Manual Reference Pages  -  WARTS (5)

NAME

warts - format for scamper’s warts storage.

CONTENTS

Description
Warts Object Header
Flags And Parameters
Addresses
Embedding Other Types
List Structure
Cycle Structure
Traceroute Structure
See Also
Authors

DESCRIPTION

This document describes the warts binary file format used by scamper(1). A warts file consists of a set of records, each of which begin with an 8 byte object header.

WARTS OBJECT HEADER

The header consists of a 2-byte magic number (0x1205), a 2-byte type value, and a 4-byte length value defining the size of the object that follows. All 16-bit and 32-bit numbers are written in network byte order. The currently defined types, and the types of scamper(1) object they map to, are as follows:
0x0001: List (scamper_list_t)
0x0002: Cycle start (scamper_cycle_t)
0x0003: Cycle definition (scamper_cycle_t)
0x0004: Cycle stop (scamper_cycle_t)
0x0005: Address (scamper_addr_t) -- deprecated
0x0006: Traceroute (scamper_trace_t)
0x0007: Ping (scamper_ping_t)
0x0008: MDA traceroute (scamper_tracelb_t)
0x0009: Alias resolution (scamper_dealias_t)
0x000a: Neighbour Discovery (scamper_neighbourdisc_t)
0x000b: TCP Behaviour Inference Tool (scamper_tbit_t)
0x000c: Sting (scamper_sting_t)
0x000d: Sniff (scamper_sniff_t)
A new type number can be requested by emailing the author of scamper. The structure of each warts record beyond the header is arbitrary, though some conventions have been established to promote extensibility.

FLAGS AND PARAMETERS

The warts routines in scamper provide the ability to conditionally store arbitrary data in a forwards compatible method. A set of flags and parameters begins with a sequence of bytes that denote which items are included. If any flags are set, then after the flags is a 2-byte field that records the length of the parameters that follow. Finally, the data follows. The following figure illustrates how flags are recorded:
   Byte zero           Byte one          Byte two
 8 7 6 5 4 3 2 1    8 7 6 5 4 3 2 1   8 7 6 5 4 3 2 1
+-+-+-+-+-+-+-+-+  +-+-+-+-+-+-+-+-+ +-+-+-+-+-+-+-+-+
|1              |  |1              | |0              |
+-+-+-+-+-+-+-+-+  +-+-+-+-+-+-+-+-+ +-+-+-+-+-+-+-+-+

The most significant bit of each byte is the ‘link’ bit; it determines if the next byte in the sequence contains flags. The low-order 7 bits of each byte signal if the corresponding field is written out in the parameters that follow. In the figure, the link bit is set to one in the first two bytes, and zero in the final byte, signifying that three flag-bytes are included.
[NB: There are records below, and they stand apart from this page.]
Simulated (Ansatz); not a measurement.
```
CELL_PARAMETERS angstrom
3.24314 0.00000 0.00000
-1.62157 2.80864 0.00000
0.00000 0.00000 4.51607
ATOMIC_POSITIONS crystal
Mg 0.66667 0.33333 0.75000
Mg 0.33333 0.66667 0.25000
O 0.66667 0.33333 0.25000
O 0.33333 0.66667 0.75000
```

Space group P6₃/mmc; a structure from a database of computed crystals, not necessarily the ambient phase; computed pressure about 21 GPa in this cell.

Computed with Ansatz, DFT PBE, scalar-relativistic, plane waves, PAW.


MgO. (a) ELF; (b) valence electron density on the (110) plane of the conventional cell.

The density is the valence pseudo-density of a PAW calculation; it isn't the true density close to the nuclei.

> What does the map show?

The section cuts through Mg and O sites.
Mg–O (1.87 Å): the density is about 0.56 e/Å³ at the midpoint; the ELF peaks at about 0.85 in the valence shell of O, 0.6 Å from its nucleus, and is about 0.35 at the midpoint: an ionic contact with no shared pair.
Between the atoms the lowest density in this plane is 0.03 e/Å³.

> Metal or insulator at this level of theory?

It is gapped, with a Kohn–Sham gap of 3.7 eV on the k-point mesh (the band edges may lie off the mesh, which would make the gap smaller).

The rest of each byte is used to record flags, whose position in the sequence signifies if a particular parameter is included. For example, if bit 6 of byte zero is set, then parameter 6 is included, and if bit 5 of byte one is set, then parameter 12 is included, and if bit 2 of byte two is set, then parameter 16 is included.

ADDRESSES

A warts file may have addresses embedded in two ways. The first is deprecated: the address is written as a data object that can be globally referenced before the data object that uses it is written. A reader therefore must keep a copy of all addresses it reads in order to be able to decode data objects that subsequently reference it, which can consume a significant amount of memory. The format of the address is
  Warts header   ID Modulo    Type     Address
+--------------+-----------+--------+----//----+
| 8 bytes      |  1 byte   | 1 byte |          |
| type = 5     |           |        |          |
+--------------+-----------+--------+----//----+

A reader determines the ID number of each address by the order in which it appears, and can sanity check the ID number it determines by comparing the lower 8 bits of the computed ID with the ID that is embedded in the record. Address ID numbers start at one; zero is reserved for when no address is embedded. The type corresponds to the type of address that follows. The currently defined types are as follows:
0x01 IPv4 address
0x02 IPv6 address
0x03 48-bit Ethernet MAC address
0x04 64-bit Firewire link address

The second method to embed an address is to embed the address in each data object that requires that address. The format of that address can take one of two forms, depending on whether or not the address is being defined or referenced. A defined address declares a new address that has scope for the data object being embedded; a reader adds the address to the end of a table so that it can be later referenced without having to re-define the address. In this method, ID numbers start from zero. The format of a defined address is:

  Address length    Type      Address
+----------------+---------+----//-----+
|  uint8_t       | uint8_t |           |
|  value > 0     |         |           |
+----------------+---------+-----------+

The format of a referenced address is:

  Magic value     ID number
+--------------+------------+
|  uint8_t     |  uint32_t  |
|  value == 0  |            |
+--------------+------------+

EMBEDDING OTHER TYPES

Bytes, unsigned 16-bit integers, and unsigned 32 bit integers are embedded directly, using network byte order where appropriate. ASCII strings are also embedded directly, including the trailing null byte to terminate the string. Time values (timeval) are embedded as two unsigned 32 bit integers; the first number counts the number of seconds that have elapsed since the Unix epoch, the second number counts the number of microseconds that have elapsed in the current second. Round-trip-time (RTT) values are embedded as a single unsigned 32 bit integer that counts the number of microseconds that elapsed.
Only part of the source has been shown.